Sox to stress the basics

Before the White Sox fell back into last place in the American League Central, manager Ozzie Guillen was looking for ways to improve in 2008.

And he didn't mention the acquisition of marquee free agents.

"We have people [in the clubhouse who] have to step it up a notch," Guillen said Thursday before the Sox got just two hits in eight innings off Zack Greinke in a 3-0 loss at Kansas City. "That's why we're going to have a little meeting [with the players] after the season. Spring training we'll have another one, and then things are going to be different."

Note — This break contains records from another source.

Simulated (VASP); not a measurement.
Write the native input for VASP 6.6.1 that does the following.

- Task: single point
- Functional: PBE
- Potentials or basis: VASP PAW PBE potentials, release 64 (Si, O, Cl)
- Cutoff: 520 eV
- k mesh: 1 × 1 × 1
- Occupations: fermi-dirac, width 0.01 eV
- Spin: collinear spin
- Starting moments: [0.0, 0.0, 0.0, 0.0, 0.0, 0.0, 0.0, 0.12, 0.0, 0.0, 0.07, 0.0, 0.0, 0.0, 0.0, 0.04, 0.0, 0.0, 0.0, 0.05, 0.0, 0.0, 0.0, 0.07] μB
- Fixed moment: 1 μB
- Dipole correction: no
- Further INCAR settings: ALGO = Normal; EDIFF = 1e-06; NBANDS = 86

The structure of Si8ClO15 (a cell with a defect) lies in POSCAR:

Guillen said spring training wouldn't be run like a boot camp, but that players will be expected to produce in exhibition games. They can't just be content with fulfilling their work to prepare for the regular season.

"They have to be ready," declared Guillen, who seemed tired of the Arizona sand that has been kicked in the Sox's face the past three springs.

Unlike the previous two springs, the Sox never rebounded from a 10-22 exhibition record in which several players got the bulk of their work in B games. Subsequently, they lacked the polish in executing the fundamentals Guillen stresses, such as bunting and hit-and-run plays.

"We're going to start that from the beginning," Guillen said. "We're going to be going first to third, and I don't care if you're out. In the meanwhile, you have to have the right players to do that. I'm not going to have [Jim] Thome, [Paul] Konerko and [Jermaine] Dye out there doing that. It's a waste of my time."

Guillen targeted the top and bottom guys in the order, such as Jerry Owens and Danny Richar.

"Get them together, read the scoreboard, how we want them to do things in certain situations, get them better right away," Guillen said. "All through spring training it's going to be about winning games. The starters are going to start, the relievers are going to relieve, the closer is going to close.

"If Bobby [Jenks] is going to pitch, he's going to pitch in the A game, no matter if he's the second pitcher to go. If they have to make a trip, if you have to play in Peoria, you're on the bus for one inning."

The Sox haven't had a winning spring training record since 2004 and are 34-59-3 since 2005.

Adopting a win-now mentally in spring training isn't foreign. Former Cubs manager Jim Riggleman employed the same strategy after the Cubs lost their first 14 regular-season games en route to a 68-94 record in 1997.

The Cubs were only 14-16 in the spring of 1998 but managed to win the National League wild-card playoff berth.

In 2000, some Oakland players quipped they should be fitted with Cactus League rings after posting a 20-11 record, but the Athletics went on to win the AL West.

And the Sox got a close-up of that intense style last spring when Tucson spring training neighbor Arizona posted a 20-12 record while possessing an all-out style behind the likes of Eric Byrnes, Stephen Drew and Justin Upton, with superfan Susan Price cheering each strikeout and hit from her front-row seat behind the Diamondbacks' dugout.

"I want them to start feeling the real thing," Guillen said. "If you're in there and you pitch one inning, fine, back to Tucson. But like I said I'm not for hiding guys in B games. I've never been for that. Go out there and perform. I don't have any kids here to hide. The rest of the league knows what these guys are going to do."